Mirsky.com: A Decaying Bone in the Craw of the Internet
Mirsky (and I never really learned his first name: sometimes it was Phillip, sometimes it was David, most of the time it was omitted) was one of those Ivy League-educated Kerouacian madmen who "burn, burn like fabulous roman candles" extinguishing themselves long before we even have an inkling that they exist. In Mirsky's case, bright-white fame came from the launch of his infamous "Mirsky's Worst Of The Web," in January of 1995, long before negativity became an authentic and bankable meme on the World Wide Web. But a deluge of hate mail caused him to stop producing WOTW by late 1996, passing the negativity baton to others (including this site).
Mirsky drifted for a few months, and even hooked up with the hapless Netslaves.com crew for several months, producing strange, often-misunderstood ideas for commercial websites before he drifted back into self-styled obscurity. In November of 1999, his site announced what millions had waited for: a comeback in the form of a new site, Mirskt.com featuring a line of completely blank T-shirts.

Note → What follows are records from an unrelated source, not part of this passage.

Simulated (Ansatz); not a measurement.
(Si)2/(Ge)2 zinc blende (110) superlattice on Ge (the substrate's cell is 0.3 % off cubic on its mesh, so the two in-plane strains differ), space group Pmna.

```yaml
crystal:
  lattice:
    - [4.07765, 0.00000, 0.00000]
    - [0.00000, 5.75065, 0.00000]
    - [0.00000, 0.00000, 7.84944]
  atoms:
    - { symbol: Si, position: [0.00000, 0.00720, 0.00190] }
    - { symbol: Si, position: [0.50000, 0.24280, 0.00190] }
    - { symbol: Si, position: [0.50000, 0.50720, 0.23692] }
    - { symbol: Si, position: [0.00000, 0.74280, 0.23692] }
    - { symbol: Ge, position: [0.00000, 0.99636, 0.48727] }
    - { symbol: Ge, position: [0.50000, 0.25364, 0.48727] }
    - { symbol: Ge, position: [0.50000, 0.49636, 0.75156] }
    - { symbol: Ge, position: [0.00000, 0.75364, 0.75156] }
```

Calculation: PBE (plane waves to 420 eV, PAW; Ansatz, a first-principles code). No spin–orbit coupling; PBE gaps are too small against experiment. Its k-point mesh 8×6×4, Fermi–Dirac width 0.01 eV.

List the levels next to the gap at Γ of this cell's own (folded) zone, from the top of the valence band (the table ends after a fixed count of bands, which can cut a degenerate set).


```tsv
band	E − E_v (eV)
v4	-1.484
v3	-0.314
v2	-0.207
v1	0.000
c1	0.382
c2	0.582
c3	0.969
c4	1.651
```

We all held our breath, and are still holding it, for eight years later, Mirsky's main site (Mirsky.com) and MirskT.com, which featured a haunting audio track entitled "Lament for Maiden in Mirsk t" (Irish Folk Song Traditional) are, in Ghost Sites parlance, "dead, showing advanced decay. Mirsky, like other Forgotten Web Celebrities, has quietly turned his back on the Web's clamorous multitudes, and I imagine him drifting somewhere in the West, lost in the purple shadows, drawing his cartoons in the shifting sands.
He could have been rich, he could have been a kingmaker, he could have been Cyber-Seinfeld, but he chose, for reasons that he would never share, to simply be alone, a strength that the rest of us will never know.